D is for Great Depression. The current financial and economic woes are now commonly viewed by commentators as the worst financial crisis since the Great Depression of the 1930s.

E is for equity. Allied Irish Banks boss Eugene Sheehy famously said in October he would "rather die than raise equity" as the group shored up its balance sheet in the face of rising loan losses.

He was forced to row back on this position this week as he prepared to make a €1bn cash call to shareholders following the Government's decision to pump €2bn into the country's biggest bank.

Bank of Ireland is being recapitalised to the same extent, while Anglo Irish Bank will hand over 75pc control of its voting rights to the State for a €1.5bn investment.

F is for Fannie Mae and Freddie Mac. The two largest providers of funding for US homeloans were effectively nationalised in September as the duo -- who between them guarantee almost half the US's troubled $12 trillion (€8.5 trillion) mortgage market -- teetered on the brink of collapse.

G is for Greenspan. Many observers believe that the policies of Alan Greenspan, who stepped down as chairman of the Federal Reserve after two decades at the helm of America's central bank, have a lot to answer for. They argue the Fed's easy debt policies following the collapse of the dotcom bubble and 9/11 terrorist attacks earlier this decade helped to foster the credit bubble which spawned the subprime crisis.

H is for hedge funds. These are private investment funds that are not generally open to the wider public and, therefore, not regulated in the same way as retail funds. They aim to make money in all types of financial conditions. Many such funds have made hundreds of millions of euro over the past two years as financial stocks plummeted -- through a strategy called 'short selling'. This involves borrowing shares and selling them. If the price drops, they profit by buying back the shares, repaying the loan and pocketing the difference. Many stock market regulators, including the Irish watchdog, banned 'shorting' of financial stocks in recent months.

I is for Iceland. The rapid expansion of the Icelandic banking system for most of this decade made it the envy of Europe as its lenders acquired assets around the continent and funded the empire-building of the country's top entrepreneurs.

It all came crashing down in 2008 as its three top banks were saved from collapse, through nationalisation.

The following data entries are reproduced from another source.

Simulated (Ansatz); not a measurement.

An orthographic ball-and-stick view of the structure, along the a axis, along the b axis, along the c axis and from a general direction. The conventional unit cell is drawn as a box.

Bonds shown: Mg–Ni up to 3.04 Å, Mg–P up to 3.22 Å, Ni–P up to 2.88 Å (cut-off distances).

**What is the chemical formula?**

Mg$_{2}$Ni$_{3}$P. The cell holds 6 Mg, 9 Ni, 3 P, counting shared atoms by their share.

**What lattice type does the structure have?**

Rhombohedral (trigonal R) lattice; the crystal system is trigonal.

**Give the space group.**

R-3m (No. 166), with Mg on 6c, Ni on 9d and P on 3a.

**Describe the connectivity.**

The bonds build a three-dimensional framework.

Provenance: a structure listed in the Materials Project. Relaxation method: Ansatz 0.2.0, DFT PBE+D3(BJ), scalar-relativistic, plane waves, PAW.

The Nordic nation -- saddled with over $100bn of liabilities and with economic output of just $14bn -- became the first developed country to request an emergency loan from the International Monetary Fund (IMF) in 30 years.

J is for Jesus, as a slew of traders and investors rediscovered God as their stock market bets tumbled amid the financial apocalypse.

K is for Jerome Kerviel, the trader with French bank Societe Generale who hit the headlines last January as the alleged perpetrator of a €4.9bn derivatives trading loss, making it -- temporarily at least -- the biggest rogue trading scandal in financial history.

L is for Lehman Brothers, the US investment banking giant, founded in 1850, whose collapse in September sent the financial markets into virtual meltdown.

M is for Bernard Madoff. The markets were stunned in recent weeks as this Wall Street grandee was charged with masterminding a $50bn fraud at his New York investment advisory firm.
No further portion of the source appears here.